When people started to travel again, more flights were added to the schedule, and it became very busy again. There were so many bags!

I started sharing my experiences as a porter on TikTok

Rachel Bacha next to an airplane.

Courtesy of Rachel Bacha



I started making the videos because my family wanted to see what I was doing at work, then the videos took off, and now I have almost 45,000 subscribers.

People really like baggage handler content, and I make funny videos like rating people’s suitcases. I also show people what I wear and what I do during a shift.

I never thought anyone would be interested in what I do as a porter, but that’s what makes TikTok so cool. It’s full of these niche worlds that you can look into, even if they might seem strange to you.

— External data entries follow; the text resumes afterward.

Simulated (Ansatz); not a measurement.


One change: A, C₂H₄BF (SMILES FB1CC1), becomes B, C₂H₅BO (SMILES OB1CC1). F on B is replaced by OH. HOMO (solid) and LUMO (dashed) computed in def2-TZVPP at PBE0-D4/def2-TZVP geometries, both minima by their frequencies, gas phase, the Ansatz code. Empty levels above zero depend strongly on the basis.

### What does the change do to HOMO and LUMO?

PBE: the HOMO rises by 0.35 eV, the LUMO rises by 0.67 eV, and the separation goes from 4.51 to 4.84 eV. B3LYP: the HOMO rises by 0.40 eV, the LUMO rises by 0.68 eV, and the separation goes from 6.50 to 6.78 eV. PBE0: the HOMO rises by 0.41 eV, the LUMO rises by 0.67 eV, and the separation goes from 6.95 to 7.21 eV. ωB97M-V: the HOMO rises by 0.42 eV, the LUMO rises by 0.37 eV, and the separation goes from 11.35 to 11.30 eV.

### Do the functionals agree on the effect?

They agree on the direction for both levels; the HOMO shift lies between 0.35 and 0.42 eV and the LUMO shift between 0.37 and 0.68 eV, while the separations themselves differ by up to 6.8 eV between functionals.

I loved being able to share my work online

The first TikTok I shared that blew up was that I was rating people’s bags. People ask me for more bag review videos all the time, and it’s so much fun.

It’s interesting because I often get people in my comments asking how they can apply or what they can do to get a job like mine. I never thought people would be so interested!

We work as hard as we can behind the scenes to make sure your bags are on time and everything runs smoothly

If I could say one thing to the general public, that’s it. If you have to wait a long time at baggage claim, just know that behind the scenes everyone is scrambling and working hard to find a solution as quickly as possible.

I feel like people think we’re just sitting in the back when their bags are late, but that’s not the case. We do everything we can, but not everything is under our control.

I don’t know how long I will continue to be a porter

I know it can be hard on my body, but I love it. I think my job as a porter changed my future. Now I think I want to stay in aviation.